The phenomena outlined above have Home in common, although the dynamics of the domestic are inconsistent from thing to thing, point to point, image to image, person to person, place to place, and so on. If you ask someone, Where (or What) is your Home? - what is the answer, beyond a street address? What are real home economics, right now? In America, is Homeland Security a settled matter? If an energy company decides to construct a pipeline through your home, what recourse will you, your family and your community have, if you say no? Command and control for privacy and property is not a clarified hierarchy today, if ever it has been, at least not for everyone, even a conceptual Everyone. Whether the access to and freedom within your domestic space is enforced or undone by the government, a syndicate of corporations or yourself is an open question, we have discovered, and not through a free press, generally speaking, or not initially anyway. How safe are you in your residence? Does your notion of Home extend beyond the walls of the structure you inhabit (possibly a box, a tent or a car) to a yard, into the village, town, city, state, region, country, continent, planet you inhabit? Is your supposition of home contingent on race, family structure, religion, socialization, politics, economic class and whatever additional or other associative order pertains to you, beyond location, location, location? If home is a place, what else is it? How much of the rest of home does any of us get to choose or reject? Or will it be defined for us, through systematic superimposition?
3
The first independent gallery project I launched was Freedom Gallery in my home town of Beckley, West Virginia in 1998. We survived a few months. The rent was minimal. The attendance for events and the foot traffic was a function of extended family connections, high school friendships, word of mouth, little blurbs in the local paper, flyers, a sign, pretty much what one would expect. I still have the hand-painted sign. My ideas about art and community are profoundly affected by the experiences that have accumulated over the decades at the cross-section of my Appalachian roots and my leaving and returning there, in no small measure due to my thinking about the place when I am absent. Collective and collaborative exhibitions like HOME01 and SEAM01 emerged directly from the connection to my mountain state home, even if the actual expositions incorporated a much broader conception of home and memory of home, since the source material came from a pool of artists’ contributions. “Where My Feet Stick to the Ground” and the other Scotland-focused shows, artworks and projects I’ve produced have their point of origin in my ancestry, which is to say, the home my ancestors left when they came to America. The ancestral home is a configuration that binds blood and bone to place with a history that is a task to maintain, much less recover, if it has been interrupted through generations, by trauma, displacement or other pressures. My first solo exhibit at Eidolon Gallery in Santa Fe, which happened roughly a decade after I completed undergraduate study, took on the divorce industry. In short, that show dealt explicitly with the wrenching effects of home dissolution, and the predatory apparatus contrived to consume those whose domestic life has failed.
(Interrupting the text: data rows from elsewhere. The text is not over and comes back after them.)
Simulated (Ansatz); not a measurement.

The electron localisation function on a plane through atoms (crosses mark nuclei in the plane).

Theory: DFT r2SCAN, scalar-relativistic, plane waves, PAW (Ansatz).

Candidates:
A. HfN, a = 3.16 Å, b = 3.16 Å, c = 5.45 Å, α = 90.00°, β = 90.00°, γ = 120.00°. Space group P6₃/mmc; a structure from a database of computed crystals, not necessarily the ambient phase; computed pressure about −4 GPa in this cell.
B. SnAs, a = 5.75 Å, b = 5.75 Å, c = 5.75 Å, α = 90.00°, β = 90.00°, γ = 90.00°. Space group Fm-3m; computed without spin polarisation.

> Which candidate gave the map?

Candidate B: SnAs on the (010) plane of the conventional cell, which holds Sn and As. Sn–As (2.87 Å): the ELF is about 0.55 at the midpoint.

I think there is a subtle logic that operates in my work, which has to do with the precept that a church is God’s house. Given my religious upbringing, it was inevitable. Frank Stella and others have poignantly written about the architecture of Western painting, about the centuries that painting served the Crowns of Europe and decorated the earthbound portals to the divine. Michelangelo’s Sistine Chapel was an important reference for my early work, but so was the reactionary, visionary production of van Gogh. Add to the mix the window/grids of the comics, the book illustrations that constituted my visual education in graphic imagination and the strange haloed projections of movies and light-emissions of television, and the platform for interpreting the sensations of my generation clarify. In essence, this combination of multimedia is the precursor of the Internet. Mine was the last cohort to experience the universe before it was compressed for mass dissemination through near total monopoly channels, and to witness the transfiguration of all language-based exchange into data packages. I chose in the early 90s to immerse myself in digital processes and media on a more or less equivalent basis with my artist practice.
Launching the Art for Humans web platform was less a launch and more an incremental build. One inspiration I had for the network structure was the typical New Mexico barrio compound/home. The adobe haciendas that the nortenos constructed were additive, as in add a baby, add a room or a wing. The family expanded dimensionally. AFH grew along the same rhizomatic lines. Daily activity did involve filling pre-existing structures with content; translating analog data to digital formats and archiving them transparently. The long-term aggregate effect seemed to align gracefully with modular design aesthetics. Reflecting on the AFH program, now in its third decade, I marvel at our naivete, and work ethic. If you think of program components as building blocks or links, it’s easy with hindsight to see how dependence on anything that could be consumed by what would become the powerhouses in the field was a weak org-design element. Autonomy over time is terribly important for technical reasons, but it is a key determinant in how one survives.
The virtual AFH, during healthy phases, was nicely harmonized with actual AFH. The promise of the web in the late 90s and into the mid-00s is hard to remedy with the shitty version that exists now. A home page in that brief period could be as sexy as a custom paint job in California car culture Classic era. A web site could be a smack in the chops or an epic adventure. The best ones were a bit of both. It was possible to spend the same time and energy constructing a net-based production as one might invest building a brick and mortar home or facility and/or undertaking a commercial venture or starting a family. What many of us failed to understand was the fragility of the medium. A prime characteristic of the virtual thing is its likelihood of disappearance. While this characteristic applies to the actual thing, too, the time frame is very different. Virtual and actual decay or decomposition both stink, if it’s your entity that’s dissolving. A virtual crash can be like a light switch turned off.
The Home Show in Astoria is a natural crescendo in the arc of this thread in my art. It allocates the proper distance to the subject, and the duration makes sense. As a concrete exposition, the display of vinyl paintings is coherent enough to establish conformity within the building. The art and architecture seem fitted, not contrived. The exhibition meshes with contemporary art protocols for emotional neutrality in the white cube. In its first stage, Home Show reintroduces moving image and web-based elements, affording the paintings their moment to project into the environment without media interference and distraction. In future iterations, there very well may be media assets and 3D objects that interact within a presentation environment for 4D VyNIL. For now, however, that is only an idea in an imaginary, formative incarnation.